30 May–10 June, 2022
Mondays, Wednesdays, and Fridays at 4:30–6:30 PM (Beirut time/GMT+3)
This seminar will be held online
REGISTRATION IS NOW CLOSED
This seminar will engage a songwriting discourse around the legacy of the collaborative communion between Egyptian composer Halim El Dabh, American choreographer Martha Graham, and Japanese-American sculptor Isamu Noguchi for the iconic 1958 ballet, Clytemnestra.
We will examine the methodology behind its music, choreography, and sculpture; its references (including the 1932 Cairo Congress of Arab Music); the development of percussion-based music notation; the inception of electronic music; the trap as a trope; and the impact Clytemnestra left on each of its creators. We’ll also be tuning in to broader collaborative strategies, such as the use of the score as a means to communicate across mediums.

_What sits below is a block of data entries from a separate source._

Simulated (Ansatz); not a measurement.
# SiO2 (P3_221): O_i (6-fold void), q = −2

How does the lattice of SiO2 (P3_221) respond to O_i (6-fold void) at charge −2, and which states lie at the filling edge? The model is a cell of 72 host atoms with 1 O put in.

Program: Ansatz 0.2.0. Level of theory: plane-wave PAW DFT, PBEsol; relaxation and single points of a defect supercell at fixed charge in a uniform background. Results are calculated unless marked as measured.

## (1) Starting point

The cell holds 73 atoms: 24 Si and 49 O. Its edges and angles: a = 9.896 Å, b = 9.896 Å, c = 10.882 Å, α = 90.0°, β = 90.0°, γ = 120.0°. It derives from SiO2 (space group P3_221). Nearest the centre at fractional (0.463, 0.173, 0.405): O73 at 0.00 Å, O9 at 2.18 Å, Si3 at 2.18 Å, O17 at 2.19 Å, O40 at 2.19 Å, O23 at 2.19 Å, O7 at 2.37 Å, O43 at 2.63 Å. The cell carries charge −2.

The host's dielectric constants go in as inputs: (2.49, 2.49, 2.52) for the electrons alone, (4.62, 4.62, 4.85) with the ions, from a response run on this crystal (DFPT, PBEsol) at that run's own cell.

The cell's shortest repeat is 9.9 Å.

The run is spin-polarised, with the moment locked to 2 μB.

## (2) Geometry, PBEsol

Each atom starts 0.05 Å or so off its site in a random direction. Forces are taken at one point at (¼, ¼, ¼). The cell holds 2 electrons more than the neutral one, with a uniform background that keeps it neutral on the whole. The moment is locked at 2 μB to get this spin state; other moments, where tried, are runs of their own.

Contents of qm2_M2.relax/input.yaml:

Joe Namy is an artist, educator, and composer, often working collaboratively and across mediums—in performance, sculpture, photography, text, video, and installation. His practice focuses on the social constructs of music and organized sound, such as the pageantry and geopolitics of opera; noise laws and the gender dynamics of bass; the colors and tones of militarization; the migration patterns of instruments and songs; and the complexities of translation from language to language, score to sound, and drum to dance. Namy holds a monthly DJ residency, Rhythm x Rhythm, on Radio Alhara; is a Sundance/TIME Studios/Kendeda fellow; and is the 2021–22 artist-in-residence for the London Borough of Barking and Dagenham.